‘Organizers’ Can’t Be Prosecuted for Terrorist Threats, Stalking, Harassment

Personal attacks on female family members not involved in the business:  the pregnant wife of one Post Brother is routinely followed taking their toddler to pre-school by picketers who blatantly picket in front of their house on a near-daily basis.
Personal attacks on female family members not involved in the business: the pregnant wife of one Post Brother is routinely followed taking their toddler to pre-school by picketers who blatantly picket in front of their house on a near-daily basis.

Union goons have a license to run wild in Pennsylvania according to a recent National Review article by Alec Torres:

Sarina Rose is commonly followed home. As she approaches work, she is taunted by protesters. Her children, eight and ten years old, have been photographed at their bus stop and followed at weekend sporting events. One time, a man cursed at her in public, formed a gun with his hands, pointed it at her, and said, “Bang, bang, bang.”

But Rose can’t take any legal action against her harassers, who are union members displeased by her company’s use of non-union labor.

When Rose did file suit against Edward Sweeney, the long-time ironworker official who had been harassing her for months, Sweeney cited the labor exemptions and was found not guilty. Municipal Judge Charles Hayden reportedly chastised both parties for “wasting my time.”

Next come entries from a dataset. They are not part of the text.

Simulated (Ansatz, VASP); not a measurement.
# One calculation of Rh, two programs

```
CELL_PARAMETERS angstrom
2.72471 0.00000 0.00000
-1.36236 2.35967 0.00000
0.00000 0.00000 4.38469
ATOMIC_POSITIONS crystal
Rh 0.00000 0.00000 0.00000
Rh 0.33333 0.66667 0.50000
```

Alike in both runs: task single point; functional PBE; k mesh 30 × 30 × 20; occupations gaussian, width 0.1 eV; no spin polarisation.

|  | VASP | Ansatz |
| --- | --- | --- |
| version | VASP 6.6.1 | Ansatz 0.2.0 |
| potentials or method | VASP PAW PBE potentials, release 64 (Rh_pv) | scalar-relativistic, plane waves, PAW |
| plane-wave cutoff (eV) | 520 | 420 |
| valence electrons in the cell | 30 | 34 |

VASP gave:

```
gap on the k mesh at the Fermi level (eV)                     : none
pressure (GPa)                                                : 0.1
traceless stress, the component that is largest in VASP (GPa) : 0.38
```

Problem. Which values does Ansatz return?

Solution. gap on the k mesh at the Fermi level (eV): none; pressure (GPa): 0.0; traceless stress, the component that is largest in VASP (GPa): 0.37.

Rose lives in Pennsylvania and is an executive at Post Bros., a construction company building apartments in Philadelphia. Under normal circumstances, she could file a lawsuit against her aggressors for stalking and harassment. Unfortunately for her, there is an exemption in Pennsylvania law that protects union members from being prosecuted for stalking, harassment, or even threatening to use a weapon of mass destruction.

“We think the law works,” Pennsylvania AFL-CIO president Rick Bloomingdale.

State representative Ron Miller is hoping to repeal the little know exemptions in the law with HB 1154, but the unions are fighting back.